Johannes Harkins is OptaPro’s recently appointed advanced analyst. In his first blog for OptaPro, Johannes discusses applying an expected goals metric to evaluate the impact of defenders. Johannes is based in Opta's American office and can be found on Twitter: @jmyrharkins
In the past year alone, advanced analysis of football statistics has made big strides, both within the professional club environment and across the online and academic community. Conversion rates, chance creation, and even expected goals are all familiar concepts regularly consumed and relied on as a strong foundation for performance evaluation. While these provide evidence that analysis has accelerated in its use of football statistics, the items at the forefront of this work tend to share a common thread: the evaluation of attacking skill. In the midst of a boom for the relevance of football data, use of statistical analysis as a means to evaluate defending has been much harder to come by.
To some extent this to be expected. Event-based data lends itself easily to evaluating offensive production, since a significant amount of (but certainly not all) attacking value is contributed on the ball. Defensive analysis, on the other hand, ends up quickly becoming a matter of evaluating alternate realities. A well-positioned defender may prevent a striker from even attempting a shot on goal. How do you put a number on preventing a shot that might have been?
In considering applying effective analysis for football I often look to work that has proven useful in other sports. For defensive metrics, we can look to the NBA, where some interesting progress has been made that’s worth examining. For a long time, on-ball statistics such as blocks and steals were used as a measure of individual defensive prowess in basketball. Recently, however, the basketball community and even the NBA itself has begun to look at statistics such as opponent shooting volume and efficiency from different areas while a player is on the court compared to how their team performs in these categories without the player. In this way, you can capture some of the defensive impact a player has on the team without trying to explicitly count new defensive statistics.
While the kinds of defensive actions recorded in event data can reveal interesting insights, it’s clear that interceptions and tackles alone do not necessarily make a competent defender. Using Opta’s database, I took a look at how this pioneering work from the NBA can be applied to football.

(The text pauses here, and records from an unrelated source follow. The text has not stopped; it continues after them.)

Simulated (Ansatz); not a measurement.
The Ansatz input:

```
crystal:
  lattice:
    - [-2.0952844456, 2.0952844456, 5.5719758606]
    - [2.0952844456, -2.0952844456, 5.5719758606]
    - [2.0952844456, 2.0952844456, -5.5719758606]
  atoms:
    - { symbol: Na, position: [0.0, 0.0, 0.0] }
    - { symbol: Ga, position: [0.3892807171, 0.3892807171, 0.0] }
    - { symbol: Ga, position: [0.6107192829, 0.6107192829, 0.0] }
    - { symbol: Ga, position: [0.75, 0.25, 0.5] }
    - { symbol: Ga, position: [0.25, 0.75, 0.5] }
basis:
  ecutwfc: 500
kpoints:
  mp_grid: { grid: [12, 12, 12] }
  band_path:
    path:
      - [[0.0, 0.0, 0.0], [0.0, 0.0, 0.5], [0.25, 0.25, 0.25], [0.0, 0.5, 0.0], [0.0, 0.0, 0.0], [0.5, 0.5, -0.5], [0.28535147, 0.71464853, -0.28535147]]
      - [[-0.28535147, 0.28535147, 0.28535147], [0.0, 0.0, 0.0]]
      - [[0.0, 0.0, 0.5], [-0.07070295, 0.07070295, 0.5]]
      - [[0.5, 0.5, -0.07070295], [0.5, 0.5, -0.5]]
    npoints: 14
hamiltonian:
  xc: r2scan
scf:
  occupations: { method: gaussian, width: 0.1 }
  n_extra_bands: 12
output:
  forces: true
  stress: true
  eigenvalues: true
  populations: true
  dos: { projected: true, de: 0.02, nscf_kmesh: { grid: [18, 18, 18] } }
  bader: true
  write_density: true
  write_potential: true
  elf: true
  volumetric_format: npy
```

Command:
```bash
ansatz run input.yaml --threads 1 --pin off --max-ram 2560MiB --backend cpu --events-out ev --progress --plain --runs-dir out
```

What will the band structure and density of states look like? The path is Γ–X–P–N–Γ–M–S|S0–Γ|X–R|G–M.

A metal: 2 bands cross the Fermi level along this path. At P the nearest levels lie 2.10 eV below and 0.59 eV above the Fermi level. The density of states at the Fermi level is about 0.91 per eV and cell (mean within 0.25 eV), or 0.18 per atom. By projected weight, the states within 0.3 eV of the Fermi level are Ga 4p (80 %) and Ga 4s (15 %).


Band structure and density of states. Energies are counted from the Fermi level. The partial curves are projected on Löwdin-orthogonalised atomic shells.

Using the an existing model for expected goals, I gathered information game by game for each defensive player in the Premier League, determining how many expected goals the opponent accumulated while the player was on the pitch, and while the player was off the pitch. I then adjusted these for the quality of opponent by subtracting the number of expected goals the opponent averaged. The final numbers for each player are an average of their expected goals allowed weighted by minutes on or off the pitch, and expressed as a per-90-minute rate statistic. Here negative numbers are desirable, since the rating measures the attacking chances allowed to the opposition.
Expected goal impact: Arsenal and Manchester United
The two teams showcased within this table have experienced different seasons in regards to defensive selection. Arsenal, particularly across the two full back positions, have used different players for regular periods of the season. Manchester United, however, have fielded ever-changing defensive line-ups in regards to both personnel and formation.
With Mathieu Debuchy injured early in the season, Arsenal featured Calum Chambers for a period of matches before Hector Bellerin was deemed first choice later in the season. Given that all three players featured for some length of time this season, there are adequate samples of Arsenal’s performance while playing with these players both on and off the pitch. The expected goals impact statistic backs Bellerin as the strongest option of the three. His rating of -0.2095 indicates that with him on the pitch, Arsenal allowed fewer expected goals than without him by 1/5th of a goal. Of course, we are only doing a defensive evaluation here - a full back would likely to be expected to contribute to the attack as well.
On the left side of the defence, both Kieran Gibbs and Nacho Monreal had spells as Arsenal’s starting full back, with Monreal holding the spot for much of the second half of the season. Monreal is rated much higher here, with Gibbs’ rating of 0.3591 implying that Arsenal performed worse defensively with him in the line-up than without.
For Manchester United, this statistic highlights the importance of Phil Jones. Having him at centre back was estimated to decrease the opponent’s expected goals by more than a third of a goal on average. Antonio Valencia and Ashley Young also rate highly, something which is mirrored by the relatively poor ratings of the players who most often filled in for them, Rafael and Luke Shaw respectively. Given the varied formations and interchanging of positions amongst Manchester United’s defensive players this season, there may be more insight to be gained by breaking down the expected goal impact of specific formations or comparing across a single position to see the influence of different players in that spot.
This metric is useful for both evaluating optimal combinations within a team as well as highlighting individual standout performers. It is not, however, a complete way to rate a defender. Basketball doesn’t map directly to football, and things such as the fluid nature of line-up changes in basketball make this a more universally applicable methodology in that case. Players like Per Mertesacker, who played nearly all of Arsenal’s minutes, have an expected goal impact which relies on a rating for him off the field based on a small sample of minutes. Furthermore, rating players based on the performance of opponents results in a number of uncontrollable variables affecting the final number. Nonetheless, this is a first step to quantifying the subtle ways in which defenders can make an impact, an area in which outside-the-box thinking is certainly required.
 This post isn’t designed to be a discussion of expected goals or the methodology therein. There are caveats to using this as a metric, including the fact that the expected goal value for a shot is a point estimate, and treating many of these as cumulative ignores a lot of variance in estimates and outcomes alike.